May 2, 2017
Global markets have been volatile recently, primarily because two major events. One is the crucial French elections and the other is President Donald Trump’s long overdue “corporate-friendly” tax proposal.
French Elections Have Markets Breathing a Sigh of Relief
The primaries of the French elections were broadly interpreted by markets as a positive outcome. Initially, the far-right nationalist Marine Le Pen had appeared to emerge as the strongest Presidential candidate. Since then, pro-EU centrist candidate Emanuel Macron has garnered momentum with convincing debate performances.
In the recently concluded first round, Macron amassed 24.01% votes vs. 21.3% for Le Pen. This has allayed fears of a Brexit-like fall-out on the French elections and a cloud over the future of the Euro zone. All eyes now focus on the second round to be held on 7-May-17 with markets pricing in a Macron win, evident particularly in the recent strength in the Euro.
An Aggressive Tax Plan Proposal in the U.S.
While there was cheer on the Euro front, President Trump sprung a modest surprise by coming forth with plans of a corporate-friendly tax culture in the U.S. In a nutshell, the tax proposals appear to benefit businesses, the middle class and high-earning individuals. Digging deeper into the numbers:
Markets Remain Skeptical of the Plan’s Passing and Viability
The U.S. Fiscal Deficit Currently at ~$600B Would Balloon Dramatically Under the Proposed Tax Plan
Early Earnings Score Card for Q4FY17
The earnings finale for the year has kicked off with most flagship companies of the NIFTY 50 reporting strong top-line growth barring IT majors, which is understandable given the broad slow down seen in the sector in terms of painful revenue transition from deal pipelines.

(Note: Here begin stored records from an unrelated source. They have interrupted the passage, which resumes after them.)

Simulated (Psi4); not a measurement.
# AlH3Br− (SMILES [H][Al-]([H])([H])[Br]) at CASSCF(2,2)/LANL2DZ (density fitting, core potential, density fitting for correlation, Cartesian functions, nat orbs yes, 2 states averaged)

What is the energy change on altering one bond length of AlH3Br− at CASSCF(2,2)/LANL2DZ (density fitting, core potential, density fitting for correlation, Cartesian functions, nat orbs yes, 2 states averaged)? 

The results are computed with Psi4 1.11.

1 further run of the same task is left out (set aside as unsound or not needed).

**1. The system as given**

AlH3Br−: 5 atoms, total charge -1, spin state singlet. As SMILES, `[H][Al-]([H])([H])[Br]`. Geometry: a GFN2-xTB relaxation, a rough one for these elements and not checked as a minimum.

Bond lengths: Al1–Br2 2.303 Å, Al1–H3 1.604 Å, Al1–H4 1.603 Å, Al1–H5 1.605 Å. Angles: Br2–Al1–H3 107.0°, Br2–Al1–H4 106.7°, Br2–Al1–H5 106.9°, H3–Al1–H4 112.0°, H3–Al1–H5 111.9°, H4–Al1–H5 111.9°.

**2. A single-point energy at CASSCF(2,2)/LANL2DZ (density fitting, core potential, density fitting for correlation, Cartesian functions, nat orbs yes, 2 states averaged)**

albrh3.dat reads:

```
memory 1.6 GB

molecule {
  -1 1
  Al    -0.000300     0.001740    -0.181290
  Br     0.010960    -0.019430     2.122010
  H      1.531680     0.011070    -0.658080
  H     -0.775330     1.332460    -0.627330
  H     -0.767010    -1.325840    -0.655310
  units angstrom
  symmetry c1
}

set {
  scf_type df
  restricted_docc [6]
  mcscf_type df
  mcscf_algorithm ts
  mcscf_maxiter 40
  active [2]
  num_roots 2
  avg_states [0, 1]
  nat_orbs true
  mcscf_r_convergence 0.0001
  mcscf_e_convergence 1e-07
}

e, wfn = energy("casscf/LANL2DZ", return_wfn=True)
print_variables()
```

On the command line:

Performance Amongst the Nifty 50 Has Been On the Whole Quite Solid, Giving the Markets Cheer
So far, 13 companies from the NIFTY 50 and 47 from the CNX 500 have reported earnings. From this limited set, a top-down sectoral perspective suggests the broader market is doing better than the NIFTY 50, driven by strong top-line growth in Materials, Financials and Consumer Discretionary.
Looking at profits, things look decidedly impressive, so far, for the CNX 500. Sales growth is double digits or higher for all sectors except IT and Utilities. Net profit growth is also similarly strong for Materials, Financials, Discretionary and Industrials.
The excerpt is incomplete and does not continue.